A is for Africa


 The first stop on the quest to cook a meal from every book in the library is Africa!

The Book: Food of the World: Africa, TimeLife, 1970.







The Menu:
  • Pumpkin Bredie (lamb & pumpkin stew) - South Africa
  • Mchicha Wa Nazi (spinach with coconut milk and peanuts) - East Africa
  • White rice


The preparation couldn't be easier.  Sear the lamb stew-meat (cut for me by the butcher), sweat a bunch of onions sliced thin on the mandoline (careful not to slice fingers), throw in chopped garlic, ginger, chillies, cinnaomon, cloves, salt, and pumpkin (fresh, cut in chunks) and cook for a while.  For the spinach: blanch and chop it, sweat some finely chopped onions and chillies, stir in coconut milk and ground peanuts and cook briefly, then add chopped spinach and cook until hot.  Rice is, well, rice.

Fortunately I detected prior to cooking that these recipes had been adjusted for the 1970s American palate.  In the stew I added more like a couple of tablespoons each of chopped garlic and ginger (as opposed to 1-2 teaspoons) and a couple of tablespoons of chillies (not just 1).  I even ventured a whole dozen or so cloves rather than the measly 4 the recipe suggested.  Thank goodness I did, too!  Otherwise the stew would have been inedibly bland, rather than the edible but very bland it turned out to be.  I knew a couple of teaspoons of seasoning couldn't be enough for  1 1/2 lbs. each of meat and pumpkin.  Next time (if there is a next time) double down again on the seasonings and don't seed the chillies first.
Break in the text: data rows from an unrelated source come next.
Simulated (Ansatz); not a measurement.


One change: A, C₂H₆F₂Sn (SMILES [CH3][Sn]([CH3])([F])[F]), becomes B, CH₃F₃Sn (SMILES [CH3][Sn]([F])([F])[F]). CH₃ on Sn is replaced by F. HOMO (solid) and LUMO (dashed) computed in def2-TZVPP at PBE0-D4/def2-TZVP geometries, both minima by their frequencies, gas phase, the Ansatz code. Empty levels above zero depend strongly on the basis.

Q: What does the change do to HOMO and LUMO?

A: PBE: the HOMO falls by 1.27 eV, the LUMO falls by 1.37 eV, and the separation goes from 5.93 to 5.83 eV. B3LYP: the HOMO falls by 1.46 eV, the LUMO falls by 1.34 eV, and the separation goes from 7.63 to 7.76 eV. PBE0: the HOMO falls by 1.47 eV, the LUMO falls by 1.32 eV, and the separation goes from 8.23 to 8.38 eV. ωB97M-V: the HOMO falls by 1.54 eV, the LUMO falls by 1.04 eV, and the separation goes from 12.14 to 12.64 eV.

The spinach, fortunately, made up for the unexciting stew.  I think this may just become a staple preparation although I will probably experiment with stronger seasoning (more chillies? garlic? ginger?) here too.  Loved the texture and richness provided by the coconut milk and peanuts.  Sort of an African creamed spinach.

It does seem that Africa's a rather big place to explore with just one meal.  I'm thinking it may merit a return visit!

Next up: we come home to the good old USA.

1 comments:

jk said...

looks lovely---thanks for the spices heads up! I'll have to take a close look at the recipes before starting!